Using Tipping Points Science to Enhance Fisheries Management

Using tipping points science to enhance fisheries management

Fisheries managers have been applying tipping points concepts in their decision-making for years. From establishing catch limits via Maximum Sustainable Yield (MSY) and Optimum Yield (OY) to defining precautionary buffers, thresholds are commonly used at the individual stock level to inform crucial fisheries management decisions. However, the Ocean Tipping Points team has identified many more opportunities to characterize and utilize non-linearities and thresholds to incorporate social, cultural, and ecosystem level tipping points into these decisions. Here you’ll find resources and guidance to help you integrate tipping points science into your own decision-making to help improve your fisheries management. 

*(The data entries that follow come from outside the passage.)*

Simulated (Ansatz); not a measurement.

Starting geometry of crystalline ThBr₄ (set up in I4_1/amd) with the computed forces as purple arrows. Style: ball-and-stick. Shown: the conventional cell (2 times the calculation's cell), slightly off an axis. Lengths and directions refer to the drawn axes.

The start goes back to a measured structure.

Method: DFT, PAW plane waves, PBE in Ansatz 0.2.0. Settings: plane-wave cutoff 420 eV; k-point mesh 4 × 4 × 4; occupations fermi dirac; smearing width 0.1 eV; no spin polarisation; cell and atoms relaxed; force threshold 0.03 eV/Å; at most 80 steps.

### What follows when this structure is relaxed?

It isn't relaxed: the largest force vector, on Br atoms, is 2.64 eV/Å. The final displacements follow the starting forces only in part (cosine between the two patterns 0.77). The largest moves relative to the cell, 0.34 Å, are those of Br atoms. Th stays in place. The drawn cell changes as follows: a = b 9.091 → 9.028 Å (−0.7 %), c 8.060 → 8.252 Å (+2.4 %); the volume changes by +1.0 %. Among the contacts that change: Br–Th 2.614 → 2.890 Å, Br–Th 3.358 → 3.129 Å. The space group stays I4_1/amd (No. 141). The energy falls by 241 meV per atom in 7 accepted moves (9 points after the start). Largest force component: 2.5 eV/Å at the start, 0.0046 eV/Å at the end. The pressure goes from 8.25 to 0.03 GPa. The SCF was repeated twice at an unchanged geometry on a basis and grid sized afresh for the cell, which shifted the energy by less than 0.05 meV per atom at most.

Why should we care about tipping points in fisheries management?

Stories of fisheries stock collapses and ecosystem regime shifts have become common around the world. From the collapse of cod in New England1,2, to the loss of coral reefs due to overfishing in the Caribbean3, to the sequential collapse of fisheries in the Black Sea4,5, these stories have become major themes in the global fisheries management narrative. Many of these systems have shifted into alternative states that make it difficult to recover or restore stocks to desired levels. Indeed, globally nearly 30% of all fisheries are collapsed or overfished6. This results in negative impacts on human communities around the globe, and is estimated to cost $50 billion a year—a loss of $2 trillion over the last 30 years7,8.  

In all of these cases, significant stock or ecosystem-level tipping points were crossed. Science that directly addresses these tipping points can provide managers with the knowledge necessary not only to anticipate or avoid future ecosystem shifts, but also to help recover stocks and ecosystems that have already crossed critical thresholds. 

How tipping points science can directly inform your fisheries management process and policy requirements

Management strategies that include identifying tipping points and integrating them into management targets have been shown to be more effective in achieving management goals than strategies that do not consider potential tipping points9.  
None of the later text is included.